It’s hard to describe how artistic the place seemed to me. Being artistic myself I felt a bit like a commoner stepping into a castle. We passed by street performers playing guitars with open cases littered with swaying bills and glimmering coins, there was a massive statue of an iron on one of the corners, stone cats stretched and climbed on brick walls, murals decorated the sides of buildings, and when we stopped to get something to eat, at the table beside us was a scholarly looking family with a very young child who wore a sweater vest and had the most perfect curly hair. He was painting while his parents talked and posed with books for photos. It was finger painting of course, but I was just blown away.


The restaurant where we ate was right across the street from the book store, which had its own magical feel.


This was my very first author event and I found myself staring at the table with the name cards and propped up books with a sort of reverant awe. Since being an author is my fondest dream, I couldn’t help but imagine what it would be like if it was my event. What if someday my name was up on a card with a book standing behind it? What if someday people traveled hours and hours to come and see me and hear me talk and buy my book? This feeling continued throughout the night, but this time it wasn’t about me, it was about the amazing Jessica Khoury, Beth Revis, Jessica Brody, Tamara Stone and Megan Spooner.


When introductions were over and everyone was seated, the authors entered like rockstars.

They began by playing a game where they had us call out page numbers and they read snippets of their books. Afterwards, there was a trivia game where I won a necklace and two posters- one of which was signed by all of the authors! The question and answer session came after that, and I have to admit, that was my favorite part. To be perfectly honest, Beth Revis’ books had always seemed vaguely interesting to me, but I kept pushing them lower and lower on my TBR pile because there were so many other things that were just… more interesting. My opinion has now changed simply because Beth Revis herself is like my writing soulmate.

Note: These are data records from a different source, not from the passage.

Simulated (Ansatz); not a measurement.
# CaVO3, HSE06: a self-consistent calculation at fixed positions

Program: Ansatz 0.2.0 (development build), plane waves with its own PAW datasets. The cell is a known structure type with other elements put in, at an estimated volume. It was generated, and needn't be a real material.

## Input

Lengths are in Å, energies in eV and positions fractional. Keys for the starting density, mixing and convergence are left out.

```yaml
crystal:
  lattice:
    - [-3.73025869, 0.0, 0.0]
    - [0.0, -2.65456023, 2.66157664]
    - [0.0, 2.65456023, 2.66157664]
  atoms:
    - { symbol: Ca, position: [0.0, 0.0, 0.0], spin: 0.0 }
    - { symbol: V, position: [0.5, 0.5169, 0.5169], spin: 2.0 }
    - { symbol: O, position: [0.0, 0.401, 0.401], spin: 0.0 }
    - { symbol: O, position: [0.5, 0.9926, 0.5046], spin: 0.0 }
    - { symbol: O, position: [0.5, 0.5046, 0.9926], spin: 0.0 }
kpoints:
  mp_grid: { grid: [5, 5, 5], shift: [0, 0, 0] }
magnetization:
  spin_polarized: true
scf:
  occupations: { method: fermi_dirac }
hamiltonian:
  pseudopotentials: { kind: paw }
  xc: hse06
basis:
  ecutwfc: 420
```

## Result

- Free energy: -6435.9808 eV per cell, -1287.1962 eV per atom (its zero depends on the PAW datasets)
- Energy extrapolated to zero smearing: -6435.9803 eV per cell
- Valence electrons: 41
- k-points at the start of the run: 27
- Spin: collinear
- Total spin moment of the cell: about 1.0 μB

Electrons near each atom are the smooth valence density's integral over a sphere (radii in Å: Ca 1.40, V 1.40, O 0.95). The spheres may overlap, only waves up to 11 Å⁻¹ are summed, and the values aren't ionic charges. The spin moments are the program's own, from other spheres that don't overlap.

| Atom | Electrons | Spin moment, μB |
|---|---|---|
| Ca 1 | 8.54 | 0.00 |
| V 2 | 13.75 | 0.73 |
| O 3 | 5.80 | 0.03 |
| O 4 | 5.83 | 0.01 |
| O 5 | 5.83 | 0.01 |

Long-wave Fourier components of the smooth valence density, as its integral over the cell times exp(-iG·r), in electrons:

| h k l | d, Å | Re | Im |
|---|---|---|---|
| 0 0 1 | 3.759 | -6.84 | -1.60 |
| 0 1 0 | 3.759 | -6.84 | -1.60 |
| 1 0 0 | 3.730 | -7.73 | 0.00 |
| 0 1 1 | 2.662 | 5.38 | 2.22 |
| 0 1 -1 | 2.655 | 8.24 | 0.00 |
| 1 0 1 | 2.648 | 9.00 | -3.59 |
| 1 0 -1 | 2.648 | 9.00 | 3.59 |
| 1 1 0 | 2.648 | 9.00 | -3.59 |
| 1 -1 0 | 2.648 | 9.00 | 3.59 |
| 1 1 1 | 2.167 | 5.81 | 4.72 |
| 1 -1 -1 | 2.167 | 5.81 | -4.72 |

There was a point when someone asked about violence in young adult books and I remember Beth Revis grabbing the microphone and stating flatly that she just blew everyone up. I’m pretty sure that amid her talk of the multitude of fictional people she killed that there was a few bouts of maniacal laughter and evil finger wriggling. Aside from that, all of the authors seemed to agree that violence in books was a necessary evil and that while at times it might be scary for the younger readers, it gives them an opportunity to learn how to deal with tragedy and the darkness that is sadly a part of our real world. It also presents a chance for parents and teens to talk about violence and instead of sheltering teens, violence in books prepares them and educates them. Megan Spooner finished out the discussion with the quote: “Fairy tales are more than true: not because they tell us that dragons exist, but because they tell us that dragons can be beaten.” (NOTE: We aren’t sure of actual source of quote, but goodreads said Neil Gaiman.)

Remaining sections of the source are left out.